I'm taking some serious notes from John Piper's book, "Don't Waste Your Life", for a sermon series I will be beginning on Mother's Day (more on the series later). I love Piper's passion and emphasis on risk being a natural part of our Christian walk. Here are a few nuggets that I thought I'd share with you. All of these quotes will be paraphrased and not direct quotes...
Chapter 5
In first century A.D. to become a Christian was to risk your life. (Hebrews 11:37-38) It was also during the first three centuries that set the pattern for the growth of the Christian church. Christians under the Roman Empire had no legal right to existence. “Maybe we will be killed for being Christians. Maybe we won’t. It’s a risk.” That was normal.
Chapter 7
The greatest cause in the world is joyfully rescuing people from hell, meeting their earthly needs, making them glad in God, and doing it with a kind, serious pleasure that makes Christ look like the Treasure He is.

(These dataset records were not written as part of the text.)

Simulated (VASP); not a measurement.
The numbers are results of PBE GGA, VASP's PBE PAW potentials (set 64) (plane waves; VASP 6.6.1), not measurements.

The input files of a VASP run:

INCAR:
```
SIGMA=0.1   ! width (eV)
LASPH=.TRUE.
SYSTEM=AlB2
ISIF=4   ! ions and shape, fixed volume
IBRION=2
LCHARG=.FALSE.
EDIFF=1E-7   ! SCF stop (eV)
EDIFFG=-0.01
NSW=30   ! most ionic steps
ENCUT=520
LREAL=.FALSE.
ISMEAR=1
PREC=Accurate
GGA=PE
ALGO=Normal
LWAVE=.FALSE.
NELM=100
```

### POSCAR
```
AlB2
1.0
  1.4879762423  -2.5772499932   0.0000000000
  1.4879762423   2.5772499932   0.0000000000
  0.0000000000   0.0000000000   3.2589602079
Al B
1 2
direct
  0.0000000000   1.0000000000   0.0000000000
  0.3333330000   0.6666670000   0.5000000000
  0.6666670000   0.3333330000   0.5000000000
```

Let’s come to the end and be able to say to a family, a church, a city, and the unreached peoples of the earth, “For your tomorrow, I gave my today. Not just for your tomorrow on earth, but for the countless tomorrows of your ever-increasing gladness in God.”
Can I get anyone else to speak with urgency along with me? Who will confront with passion and tears? Who pleads with people to not waste their lives? Who will love them enough to show them a life so radical and so real and so costly and Christ-saturated that they feel the emptiness and insignificance of protecting a life they will eventually lose anyway?